We overrule point of error one.
SUFFICIENCY OF THE EVIDENCE
In his second point of error, appellant argues the evidence was insufficient to sustain his conviction for capital murder because the State did not prove intent. Specifically, appellant contends he should have been convicted of felony murder because the State failed to show that appellant intended to cause Cruz's death. Appellant's theory of the case was that the gun went off accidentally when Cruz grabbed for it.
Standard of Review
We review a challenge to the legal sufficiency of the evidence under the standard enunciated in Jackson v. Virginia, 443 U.S. 307, 318-20, 99 S. Ct. 2781, 2788-89 (1979). See Ervin v. State, 331 S.W.3d 49, 52-56 (Tex. App.—Houston [1st Dist.] 2010, pet. ref'd) (citing Brooks v. State, 323 S.W.3d 893, 894-913 (Tex. Crim. App. 2010)). Under the Jackson standard, evidence is insufficient to support a conviction if, considering all the record evidence in the light most favorable to the verdict, no rational factfinder could have found that each essential element of the charged offense was proven beyond a reasonable doubt. See Jackson, 443 U.S. at 317, 317-19, 99 S. Ct. at 2788-89; Laster v. State, 275 S.W.3d 512, 517 (Tex. Crim. App. 2009). Evidence is insufficient under this standard in four circumstances: (1) the record contains no evidence probative of an element of the offense; (2) the record contains a mere "modicum" of evidence probative of an element of the offense; (3) the evidence conclusively establishes a reasonable doubt; and (4) the acts alleged do not constitute the criminal offense charged. See Jackson, 443 U.S. at 314, 318 n.11, 320, 99 S. Ct. at 2786, 2789 & n.11; Laster, 275 S.W.3d at 518; Williams v. State, 235 S.W.3d 742, 750 (Tex. Crim. App. 2007).

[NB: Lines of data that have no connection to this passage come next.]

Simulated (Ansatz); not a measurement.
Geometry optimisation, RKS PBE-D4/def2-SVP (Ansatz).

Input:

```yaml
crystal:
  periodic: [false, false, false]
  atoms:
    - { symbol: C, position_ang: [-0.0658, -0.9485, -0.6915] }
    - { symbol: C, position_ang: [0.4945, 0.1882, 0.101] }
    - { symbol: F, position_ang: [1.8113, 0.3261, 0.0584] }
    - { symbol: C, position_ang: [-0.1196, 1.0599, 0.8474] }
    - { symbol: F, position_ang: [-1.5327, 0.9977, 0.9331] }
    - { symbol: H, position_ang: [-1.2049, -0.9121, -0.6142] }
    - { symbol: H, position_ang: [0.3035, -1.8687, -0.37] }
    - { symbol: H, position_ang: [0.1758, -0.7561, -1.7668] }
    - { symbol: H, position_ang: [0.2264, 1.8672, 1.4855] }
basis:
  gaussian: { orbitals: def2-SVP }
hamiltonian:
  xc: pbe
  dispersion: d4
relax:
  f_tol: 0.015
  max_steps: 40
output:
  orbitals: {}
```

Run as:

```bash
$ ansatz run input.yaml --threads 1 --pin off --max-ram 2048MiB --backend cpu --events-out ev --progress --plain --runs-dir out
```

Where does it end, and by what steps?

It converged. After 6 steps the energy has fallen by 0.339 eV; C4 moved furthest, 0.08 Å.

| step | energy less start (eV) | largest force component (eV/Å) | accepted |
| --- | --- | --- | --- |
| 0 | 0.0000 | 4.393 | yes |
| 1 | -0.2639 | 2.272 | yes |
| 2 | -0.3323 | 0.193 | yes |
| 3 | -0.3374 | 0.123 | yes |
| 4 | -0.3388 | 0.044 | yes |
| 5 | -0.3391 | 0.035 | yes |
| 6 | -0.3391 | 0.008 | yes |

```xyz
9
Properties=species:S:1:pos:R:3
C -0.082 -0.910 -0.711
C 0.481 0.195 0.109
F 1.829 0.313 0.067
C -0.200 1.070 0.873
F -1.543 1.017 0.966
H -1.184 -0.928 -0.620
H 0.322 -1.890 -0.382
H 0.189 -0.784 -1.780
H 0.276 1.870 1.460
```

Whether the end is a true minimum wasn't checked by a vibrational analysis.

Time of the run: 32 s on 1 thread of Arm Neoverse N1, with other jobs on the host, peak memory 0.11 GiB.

The Jackson standard gives full play to the responsibility of the factfinder to resolve conflicts in the testimony, to weigh the evidence, and to draw reasonable inferences from basic facts to ultimate facts. See Jackson, 443 U.S. at 318-19, 99 S. Ct. at 2788-89; Clayton v. State, 235 S.W.3d 772, 778 (Tex. Crim. App. 2007). An appellate court presumes the factfinder resolved any conflicts in the evidence in favor of the verdict and defers to that resolution, provided that the resolution is rational. See Jackson, 443 U.S. at 326, 99 S. Ct. at 2793. If an appellate court finds the evidence insufficient under this standard, it must reverse the judgment and enter an order of acquittal. See Tibbs v. Florida, 457 U.S. 31, 41, 102 S. Ct. 2211, 2218 (1982).
Applicable Law
A person commits the offense of capital murder if he intentionally commits murder while in the course of committing a robbery. TEX. PENAL CODE ANN. § 19.03(a)(2) (Vernon Supp. 2011). Felony murder is a lesser-included offense of capital murder. Threadgill v. State, 146 S.W.3d 654, 665 (Tex. Crim. App. 2004); Fuentes v. State, 991 S.W.2d 267, 272 (Tex. Crim. App. 1999). The element distinguishing capital murder from felony murder is the intent to kill. Threadgill, 146 S.W.3d at 665; Fuentes, 991 S.W.2d at 272. Felony murder is an unintentional murder committed in the course of committing a felony, whereas capital murder includes an intentional murder committed in the course of robbery. Threadgill, 146 S.W.3d at 665; Fuentes, 991 S.W.2d at 272.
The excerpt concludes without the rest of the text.